Fresh, pure and tasty – from organic Mt. Domet Double Cream to sheep’s milk Monte Cristo, Whitestone’s award-winning cheeses are a perfect reflection of the pristine natural environment that created them, says Managing Director Bob Berry.
“The distinctly regional flavours of our cheeses capture the character of North Otago where we are located, from its lofty mountains, quality pastures and clean air to the windswept coastline.”
The Whitestone Cheese award-winning range of 18 hand-crafted varieties includes organic camembert, feta, brie, double cream plus their own unique semi-soft varieties, Airedale, Farmhouse and Livingstone Gold, and 2006 National Cheese Champion Windsor Blue.
In its first international competition Whitestone was awarded Gold at the recent Brisbane International Cheese Awards, ahead of many of Europe’s best known blue cheeses.
Mr Berry says Whitestone’s high profile medal success has been a great sales asset in New Zealand and internationally.
“For example, we are now listed in key Australian and major US supermarket chains on the strength of our successes in the New Zealand Champions of Cheese Awards. Our Windsor Blue won the Champion Export Cheese in 2003 and National Champion in 2006, while our cheesemaker, Jason Tarrant, was named Champion Cheesemaker in 2005. We’ve also been awarded numerous Gold Medals for Windsor Blue and other cheeses we produce.

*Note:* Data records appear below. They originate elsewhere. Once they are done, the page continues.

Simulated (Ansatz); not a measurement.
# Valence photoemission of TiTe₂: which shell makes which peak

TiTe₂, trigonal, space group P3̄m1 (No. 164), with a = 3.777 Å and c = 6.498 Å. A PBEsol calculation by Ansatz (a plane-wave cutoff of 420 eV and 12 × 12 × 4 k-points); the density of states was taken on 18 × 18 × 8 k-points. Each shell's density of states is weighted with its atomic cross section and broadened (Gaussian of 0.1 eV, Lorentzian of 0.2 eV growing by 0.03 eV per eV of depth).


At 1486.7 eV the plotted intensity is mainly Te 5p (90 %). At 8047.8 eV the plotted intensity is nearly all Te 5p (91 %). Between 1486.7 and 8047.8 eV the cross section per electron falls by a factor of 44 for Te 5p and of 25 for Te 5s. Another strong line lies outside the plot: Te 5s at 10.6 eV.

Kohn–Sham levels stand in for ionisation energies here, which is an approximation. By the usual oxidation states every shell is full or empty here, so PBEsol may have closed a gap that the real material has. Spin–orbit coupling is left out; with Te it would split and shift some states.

“Winning medals does not only help to open doors for listing in new outlets, but has also boosted sales of our cheeses in existing overseas retail outlets.”
Whitestone cheeses are sold in retail outlets in both Sydney and Brisbane, and Mr Berry says winning a gold medal at the recent Brisbane cheese awards will give sales a boost in Queensland.
“Concentrating on selected markets and taking part in awards and food and beverage shows located in key cities has been a good strategy for us in Australia.”
He says support from New Zealand Trade and Enterprise to attend trade events in Australia has also been a key to success, giving the company exposure and feedback on the potential opportunities for its products in the Australian market.
Mr Berry says Whitestone’s Windsor Blue is New Zealand’s most decorated cheese winning nine trophies and ten gold medals, before taking out the national title of Cuisine Champion of Champions 2006.
Each hand-crafted Windsor Blue is dry salted and turned twice weekly while it matures for sixty days in a humidity/temperature-controlled cheese room. The outcome is a soft gracious texture with a creamy “sensual mouth feel”. The flavor created by the blue culture balances with the rich cream cheese, creating a unique style which is not over powering and a taste sensation for cheese lovers of all ages.
Whitestone Cheese is New Zealand’s largest producer of organic specialty cows’ milk cheeses, says Mr Berry. It also makes a number of award-winning sheep’s milk cheeses, as well as vegetarian cheeses which it exports to the USA and Australia Its organic cow milk cheeses are registered with AGRIQUALITY, USDA Natural Organic Programme and IFOAM.
“Our organic story starts with the soil where the use of artificial fertilisers and harmful sprays is not permitted as is the use of growth promoters, antibiotics or artificial drenches. Our happy contented cows are given special treatment, having large paddocks, ample grazing and a stress-free environment.”
Factory and intensive livestock farming is prohibited under the organic certification, as is the use of growth promoters, antibiotics, artificial drenches and chemical parasite controls. The making of the cheese is also stringently monitored for compliance criteria. No artificial additives are used, while the rennets, starters and cultures are all natural products.
“Whitestone cheese-making craft is a natural process, with the organic certification guaranteeing the best principles of natural and wholesome food production.”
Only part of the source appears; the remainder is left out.